While the ruling to freeze enrollment at the University of California–Berkeley is under appeal, a bill was introduced on Feb. 22 that would make California public universities’ housing developments exempt from environmental review.
Senate Bill 886, introduced by Sen. Scott Wiener (D-San Francisco) would make University of California, California State University, and California Community College housing development exempt from the California Environmental Quality Act—known as CEQA—an environmental review process that spells out the potential adverse impacts of a proposed development.
“Housing is essential to make these universities work for everyone,” Wiener wrote Feb. 22 on Twitter. “Currently, an obscene [percentage] of students are homeless or housing unstable – 10% of CSU students, 16% of UC students & 19% of community college students. This undermines their education.”
California has long led the way on the environmental review of projects. CEQA—which measures environmental impacts such as increased traffic, noise, or pollution, to name a few, that would occur if a project is created—was passed into law in 1970.
Weiner’s bill comes after a Berkeley neighborhood group sued the university over its plans to expand. The group claims that the university failed to comply with CEQA and hadn’t provided enough information on how the housing projects would affect the community, including traffic, noise, and other environmental consequences.
An Alameda Superior Court Judge ruled on Aug. 24, 2021, in the residents’ favor and ordered the university to cap its enrollment, including the reduction of over 3,000 new students for the upcoming 2022–23 school year.
California Gov. Gavin Newsom filed an amicus brief on Feb. 18 urging the California Supreme Court to stay the previous judge’s order while the case is being appealed.

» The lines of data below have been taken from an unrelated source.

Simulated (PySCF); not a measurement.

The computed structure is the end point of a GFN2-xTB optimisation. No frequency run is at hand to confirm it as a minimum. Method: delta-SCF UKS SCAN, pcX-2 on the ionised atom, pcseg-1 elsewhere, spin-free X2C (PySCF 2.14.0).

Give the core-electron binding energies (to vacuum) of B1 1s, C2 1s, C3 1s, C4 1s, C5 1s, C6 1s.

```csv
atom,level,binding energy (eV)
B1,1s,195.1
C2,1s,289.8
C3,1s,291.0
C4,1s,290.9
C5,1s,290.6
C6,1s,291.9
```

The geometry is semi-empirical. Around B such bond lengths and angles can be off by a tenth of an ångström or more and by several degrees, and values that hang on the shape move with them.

While many have championed CEQA for protecting the environment, others said it’s a tool that’s abused to either slow development or stop it altogether.
“CEQA is a critical law to protect the environment,” Wiener posted on Twitter. “Sadly, it’s been used to stop or delay our public universities from building housing for students [and] faculty.”
Wiener also suggested that building more university housing is “climate-friendly,” since it allows students and faculty to live within a walkable distance from school and not need to drive.